On Monday, the U.S. House of Representatives Select Committee on Intelligence report explicitly called out Chinese electronics corporations Huawei and ZTE as potential national security threats for the United States. The recommendations to avoid products and components from those companies could have wide-ranging effects on U.S. technology companies and buyers.
China's Hard-Core Rep
The report drafted by the Committee, recommended "…[t]he United States should view with suspicion the continued penetration of the U.S. telecommunications market by Chinese telecommunications companies" as a backdrop to dealing with all Chinese firms in that sector, and specifically called out ZTE and Huawei.
"Private-sector entities in the United States are strongly encouraged to consider the long-term security risks associated with doing business with either ZTE or Huawei for equipment or services," the report stated.

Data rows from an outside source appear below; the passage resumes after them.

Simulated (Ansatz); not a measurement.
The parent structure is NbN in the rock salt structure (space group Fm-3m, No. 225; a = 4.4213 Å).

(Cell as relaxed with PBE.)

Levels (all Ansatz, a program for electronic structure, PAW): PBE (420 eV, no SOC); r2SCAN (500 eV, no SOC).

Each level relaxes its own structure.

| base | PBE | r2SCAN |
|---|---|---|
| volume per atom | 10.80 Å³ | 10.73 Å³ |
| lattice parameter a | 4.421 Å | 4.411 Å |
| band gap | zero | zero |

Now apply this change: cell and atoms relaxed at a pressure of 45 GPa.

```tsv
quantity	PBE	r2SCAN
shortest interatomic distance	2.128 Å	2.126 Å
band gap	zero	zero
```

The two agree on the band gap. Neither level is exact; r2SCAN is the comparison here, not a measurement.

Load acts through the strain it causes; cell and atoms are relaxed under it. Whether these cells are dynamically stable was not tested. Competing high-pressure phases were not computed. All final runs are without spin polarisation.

Both Huawei and ZTE have been linked by U.S. investigators as having close ties to the Chinese military, and both companies were accused earlier this year of selling equipment that would relay data back to China… allegations both companies have strongly denied.
Huawei and ZTE both vehemently denied today's report's conclusions. "We have to suspect that the only purpose of such a report is to impede competition and obstruct Chinese ICT companies from entering the US market," Huawei said in a statement to the press.
Given the lengths that technology companies will go to to protect their markets in the courtroom, it is not so far-fetched to assume that some well-placed lobbyists could exert some influence on House Committee members and paint ZTE and Huawei as bad actors. And that could be what's going on here.
But where there's smoke, there's often fire, and as noted, this isn't the first time suspicions have been raised about relying too much on components from our strategic competitors. For example, a number of private and public officials have long made it a standard practice to take extreme care with their electronics when visiting mainland China to avoid having their privacy and security compromised.
The Complex Western Pacific Climate
Rocky relations with the increasingly powerful and assertice People's Republic of China in a U.S. election season further complicates an already tense trade and political situation throughout the Western Pacific. Since the end of World War II, the U.S. has projected a very strong presence in that part of the world, particularly in its relationships with Japan and South Korea, and keeping a balance in trade, resource and security interests in that region of the world remains challenging.
The political complexities in a region where billions of dollars of electronics are designed and manufactured (electronics that Americans consume voraciously and that underpin much of our computing and communciations device and infrastructure), are very much a part of the reason why the U.S. is renewing its efforts to establish a presence in Western Pacific, to give all nations in East Asia a clear signal that America is not going away. While the U.S. publicly denies that it's trying to "contain" China, there is little doubt that that's exactly what it's trying to do.
Watching The Ripple Effect
Today's Committee report will most certainly cool U.S.-Chinese relations, though listening to both U.S. Presidential candidate's stump speeches would probably have the same effect. If the rhetoric continues, each side might be tempted to start a more aggressive form of conflict, such as a trade war.
If U.S. companies abide by the recommendations of the report, it will be hard to tell what the immediate effects will be. It could prompt re-examining existing agreements with Huawei, ZTE and U.S. partners and would be even more likely to affect deals still in the planning stages.
Both companies make parts used to build electric power grids and banking and finance systems, not to mention parts for consumer devices. If any of those parts were critical to the manufacture of other companies' finished products and were blocked by participation in this embargo, it could create a scarcity that would bump up prices right before the U.S. holiday shopping season.
And there's no telling what China might do in retaliation. The complexities of the Asian markets are layered with many nuances, and the chain of cause and effect can be just as complex.
One possible first volley in such a push back could be a slow-down or cancellation of Beijing-vased Lenovo's recently announced plans to build a new computer manufacturing facility in Whitsett, North Carolina . If that deal's status changes, it would be a stinging financial and political blow to that region.
There is no sign yet that the Lenovo deal, or any other recent U.S.-Chinese deal, will be altered, but it is a possibility. But even if China chooses not to respond directly, U.S. participation in this recommended embargo will undoubtedly affect the global elecronics market and put further stress on gobal economies.